Ballance was unbeaten on 104 at the close and beleaguered captain Cook survived a dropped catch to silence his critics with a battling knock after making a brave decision to bat first.


Ian Bell (16 not out) and Ballance safely negotiated the second new ball and the pair will resume on Monday when England will bid to post a large total as they bid to level the five-match series.

Cook, in dreadful recent form which has led to calls from former England captains Michael Vaughan, Geoff Boycott, Mike Atherton and Kevin Pietersen to step down, had a huge slice of luck on 15 when he was dropped by Ravindra Jadeja at slip.

He survived to add 158 with Ballance, who joined an elite group of players by scoring his third century in his first six tests.

Cook batted with few alarms and was looking good for his 26th test century when he feathered a faint edge down the leg side off Jadeja and was caught by wicketkeeper Mahendra Singh Dhoni.

“The reception was like nothing I’ve ever experienced. It was a really nice feeling,” Cook said.

“I was delighted to get 95 but also frustrated that I didn’t get a hundred but if you’d have offered me that score yesterday I’d have snapped your hand off.

“It has given me some confidence that my batting is going in the right direction and hopefully I can carry on scoring runs.”

Cook did, however, reach a significant personal landmark as he overtook David Gower to move into third place in the list of England’s all-time leading test run-scorers, on 8,257. Graham Gooch leads the list with 8,900 from Alec Stewart on 8,463.

“They’re really nice achievements aren’t they but at the beginning of the day I wasn’t thinking about it at all,” Cook said.
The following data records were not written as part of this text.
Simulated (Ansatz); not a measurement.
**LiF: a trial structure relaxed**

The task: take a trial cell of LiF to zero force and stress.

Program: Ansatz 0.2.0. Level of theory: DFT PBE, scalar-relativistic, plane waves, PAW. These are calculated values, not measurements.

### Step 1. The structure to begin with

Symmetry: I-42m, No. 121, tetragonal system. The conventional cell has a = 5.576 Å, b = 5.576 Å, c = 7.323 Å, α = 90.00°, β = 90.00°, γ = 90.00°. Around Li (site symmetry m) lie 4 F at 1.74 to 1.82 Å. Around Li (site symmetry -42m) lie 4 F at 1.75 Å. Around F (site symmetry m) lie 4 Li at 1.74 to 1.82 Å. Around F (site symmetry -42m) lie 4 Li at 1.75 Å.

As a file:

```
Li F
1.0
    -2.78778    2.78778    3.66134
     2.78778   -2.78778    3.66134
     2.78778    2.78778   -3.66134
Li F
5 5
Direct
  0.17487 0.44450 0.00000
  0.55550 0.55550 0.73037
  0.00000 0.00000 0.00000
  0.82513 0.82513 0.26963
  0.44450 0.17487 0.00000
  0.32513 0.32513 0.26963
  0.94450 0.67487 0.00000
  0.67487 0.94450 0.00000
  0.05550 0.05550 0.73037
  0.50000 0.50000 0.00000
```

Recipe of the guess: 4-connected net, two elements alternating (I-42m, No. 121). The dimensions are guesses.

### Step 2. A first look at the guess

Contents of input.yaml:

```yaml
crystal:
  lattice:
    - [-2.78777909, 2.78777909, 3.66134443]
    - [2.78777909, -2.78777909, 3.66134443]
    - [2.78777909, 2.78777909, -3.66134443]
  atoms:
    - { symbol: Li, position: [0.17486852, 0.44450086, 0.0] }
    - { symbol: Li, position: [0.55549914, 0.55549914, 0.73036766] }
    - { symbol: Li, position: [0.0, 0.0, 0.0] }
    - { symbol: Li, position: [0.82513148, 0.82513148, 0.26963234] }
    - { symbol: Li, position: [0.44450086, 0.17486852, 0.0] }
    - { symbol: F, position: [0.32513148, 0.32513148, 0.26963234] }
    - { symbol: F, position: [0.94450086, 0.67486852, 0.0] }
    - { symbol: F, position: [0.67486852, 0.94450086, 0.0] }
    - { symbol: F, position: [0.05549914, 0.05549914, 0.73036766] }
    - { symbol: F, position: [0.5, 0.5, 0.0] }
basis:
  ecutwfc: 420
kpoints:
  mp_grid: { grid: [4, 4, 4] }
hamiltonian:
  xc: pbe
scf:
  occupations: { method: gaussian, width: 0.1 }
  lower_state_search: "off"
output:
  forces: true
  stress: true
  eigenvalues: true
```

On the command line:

Cook made the brave call to bat after winning the toss and despite a hint of movement for the seamers, the hosts lost only Sam Robson for 26 in the morning, caught at third slip off Mohammed Shami.

The afternoon session belonged to England, although India’s Bhuvneshwar Kumar and debutant Pankaj Singh began to find their length with much greater consistency.


Ballance survived a close caught behind call and several deliveries whistled just past the outside edge before he and Cook reached tea with an unbroken partnership of 131.

Cook looked nervous in the nineties and he perished trying to pull a short leg-side delivery from Jadeja which he nicked through to Dhoni.

Ballance had upped the scoring rate and reached his century, which included 15 fours, with a perfectly-timed boundary.

He was well supported by Bell, although the experienced right-hander was fortunate to survive following a close lbw shout off Singh.

“Today the scoreboard says it’s not our day and it wasn’t the best day on tour for our bowling attack but Pankaj bowled pretty well and if things went his way he would have had a couple of wickets,” India bowling coach Joe Dawes said.

“There’s improvement to make tomorrow and hopefully we can get an early breakthrough.

“If we can get two or three poles in the morning we’ll be well back in it. We need to make them play a little bit more.”